Out-of-core Graph Algorithms#

An important application case of GraphAr is to serve out-of-core graph processing scenarios. With the graph data saved as GAR files in the disk, GraphAr provides a set of reading interfaces to allow to load part of graph data into memory when needed, to conduct analytics. While it is more convenient and efficient to store the entirety of the graph in memory (as is done in BGL), out-of-core graph processing makes it possible to complete analytics on the large-scale graphs using limited memory/computing resources.

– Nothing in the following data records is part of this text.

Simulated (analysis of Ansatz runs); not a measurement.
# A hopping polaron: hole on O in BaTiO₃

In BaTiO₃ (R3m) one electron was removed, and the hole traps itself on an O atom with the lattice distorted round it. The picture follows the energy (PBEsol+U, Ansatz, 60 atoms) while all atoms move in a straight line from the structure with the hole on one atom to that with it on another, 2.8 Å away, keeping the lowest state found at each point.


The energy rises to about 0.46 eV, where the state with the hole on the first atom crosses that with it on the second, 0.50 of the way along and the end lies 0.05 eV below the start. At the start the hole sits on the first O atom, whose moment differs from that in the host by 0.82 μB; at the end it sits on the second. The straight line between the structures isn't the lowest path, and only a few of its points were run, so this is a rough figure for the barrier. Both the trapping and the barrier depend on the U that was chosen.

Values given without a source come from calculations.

The are some out-of-core graph analytic algorithms that have been implemented based on GraphAr, include:

  • PageRank (PR)

  • Connected Components (CC)

  • Breadth First Search (BFS)

These algorithms represent for different compute patterns and are usually building blocks for constructing other graph algorithms.

PageRank#

PageRank (PR) is an algorithm used by Google Search to rank web pages in their search engine results. The source code of PageRank based on GraphAr located at pagerank_example.cc, and the explanations can be found in the Getting Started page.

Connected Components#

A weakly connected component is a maximal subgraph of a graph such that for every pair of vertices in it, there is an undirected path connecting them. And Connected Components (CC) is an algorithm to identify all weakly connected components in a graph. CC based on BGL is provided in GraphAr, also, we implement out-of-core algorithms for this application.

A typical method for calculating CC is label propagation. In this algorithm, each vertex is attached with a property which represents its component label, being its own vertex id initially. In the subsequent supersteps (i.e., iterations), a vertex will update its label if it receives a smaller id and then it propagates this id to all its neighbors.

This algorithm can be implemented based on streaming the edges via GraphAr’s reading interface. That is to say, the edges are accessed and processed chunk by chunk, instead of being loaded into memory at once (as in the BGL example).

// construct the edge collection in GraphAr
auto &edges = ...
auto it_begin = edges.begin(), it_end = edges.end();

// initialize for all vertices
std::vector<GraphArchive::IdType> component(num_vertices);
for (GraphArchive::IdType i = 0; i < num_vertices; i++)
  component[i] = i;

// stream all edges for each iteration
for (int iter = 0; ; iter++) {
  bool flag = false;
  for (auto it = it_begin; it != it_end; ++it) {
    GraphArchive::IdType src = it.source(), dst = it.destination();
    // update
    if (component[src] < component[dst]) {
        component[dst] = component[src];
        flag = true;
    } else if (component[src] > component[dst]) {
        component[src] = component[dst];
        flag = true;
    }
  }
  // check if it should terminate
  if (!flag) break;
}

The file cc_stream_example.cc located inside the source tree contains the complete implementation for this algorithm. Also, we can only process active vertices (the vertices which are updated in the last iteration) and the corresponding edges for each iteration, since an inactive vertex does not need to update its neighbors. Please refer to cc_push_example.cc for the complete code.

Tip

In this example, two kinds of edges are used. The ordered_by_source edges are used to access all outgoing edges of an active vertex, and ordered_by_dest edges are used to access the incoming edges. In this way, all the neighbors of an active vertex can be accessed and processed.

Although GraphAr supports to get the outgoing (incoming) edges of a single vertex for all adjList types, it is most efficient when the type is ordered_by_source (ordered_by_dest) since it can avoid to read redundant data.